Living Acres

Living Acres: The Research

August 29, 2016

Small Milkweed Plantings

Over the last year, BASF has taken to the research fields to find the best practices for planting milkweed. The first trial took place during the summer of 2015 in Holly Springs, North Carolina. This initial study had one goal in mind: figure out how to grow milkweed.

During the inaugural Living Acres research trial, scientists at BASF observed the way milkweed plants were established from various methods of planting, such as planting seeds, root stalk or transplants. They planted two species of milkweed, common milkweed and butterfly milkweed. The first year of research found that milkweed is quite difficult to grow from seed. The milkweed plants of either species that did best were those that grew from transplants. Root stalk and then seeds were the next most successful plantings. Since seedlings require a time-intensive process to begin, the recommendation from this initial study is to plant milkweed root stalk sections for the easiest and most successful start to a milkweed stand.

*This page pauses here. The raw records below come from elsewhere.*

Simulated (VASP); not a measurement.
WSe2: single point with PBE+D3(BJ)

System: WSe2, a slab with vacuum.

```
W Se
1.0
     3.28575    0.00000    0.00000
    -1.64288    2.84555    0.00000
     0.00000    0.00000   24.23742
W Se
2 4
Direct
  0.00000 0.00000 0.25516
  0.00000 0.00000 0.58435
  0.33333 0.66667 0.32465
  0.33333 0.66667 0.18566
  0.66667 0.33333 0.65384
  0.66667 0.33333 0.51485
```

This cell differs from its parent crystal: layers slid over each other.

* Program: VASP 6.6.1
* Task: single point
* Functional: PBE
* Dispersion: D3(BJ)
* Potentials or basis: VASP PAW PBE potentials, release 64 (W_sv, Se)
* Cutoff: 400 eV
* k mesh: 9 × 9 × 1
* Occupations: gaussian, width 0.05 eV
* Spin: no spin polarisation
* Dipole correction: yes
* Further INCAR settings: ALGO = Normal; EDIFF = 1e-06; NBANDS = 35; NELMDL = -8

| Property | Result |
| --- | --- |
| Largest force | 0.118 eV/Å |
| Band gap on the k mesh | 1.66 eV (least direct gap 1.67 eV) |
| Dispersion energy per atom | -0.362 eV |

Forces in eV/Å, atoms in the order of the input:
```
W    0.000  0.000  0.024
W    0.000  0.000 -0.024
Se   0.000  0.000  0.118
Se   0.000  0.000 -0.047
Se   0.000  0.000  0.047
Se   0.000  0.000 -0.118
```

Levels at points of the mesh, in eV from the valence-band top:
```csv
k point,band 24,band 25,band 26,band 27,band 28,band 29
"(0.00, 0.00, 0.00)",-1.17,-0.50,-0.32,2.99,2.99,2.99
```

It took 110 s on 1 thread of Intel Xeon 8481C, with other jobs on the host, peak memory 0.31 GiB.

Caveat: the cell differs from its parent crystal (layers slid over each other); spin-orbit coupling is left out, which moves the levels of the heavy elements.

Much to their surprise, researchers found monarch butterflies on the plants the first year including larvae and several chrysalides. Many of the chrysalides found on the Holly Springs farm were several feet away from the milkweed plot. After doing a bit of secondary research, the team found that monarch larvae can crawl hundreds of feet from where they hatch to find safe places to undergo metamorphosis.

This summer, two additional milkweed research plots were planted at the Seymour, Illinois and Story City, Iowa research farms. These two news plots, as well as the Holly Springs plot, were planted in non-cropland areas around the farm. Ditches, river embankments and CRP (Conservation Reserve Program) lands were utilized to demonstrate where a farmer might plant milkweed and the trials they might face in establishing milkweed in these areas.

And the plots were not without trials. The milkweed in Story City was hit with a heavy hail storm soon after planting and then contended with a period of significant drought. The milkweed at the Seymour location had fierce competition from the existing plants and grasses in the CRP land.

There were surprises with these plots as well. The CRP land in Seymour was already chock-full of native common milkweed plants, with some even crossing paths with the research plots planted there.

The official findings from these plots are still pending, but there have been takeaways from this summer’s research. There does not appear to be any encroachment of milkweed into production fields, as seen by the native milkweed in Seymour. Young milkweed plants started from seedling transplants or root stalk are more competitive than expected, even under significant stress. Next spring will reveal whether milkweed suffering hail and drought damage can rebound to produce strong, healthy plants that can support monarch butterfly reproduction.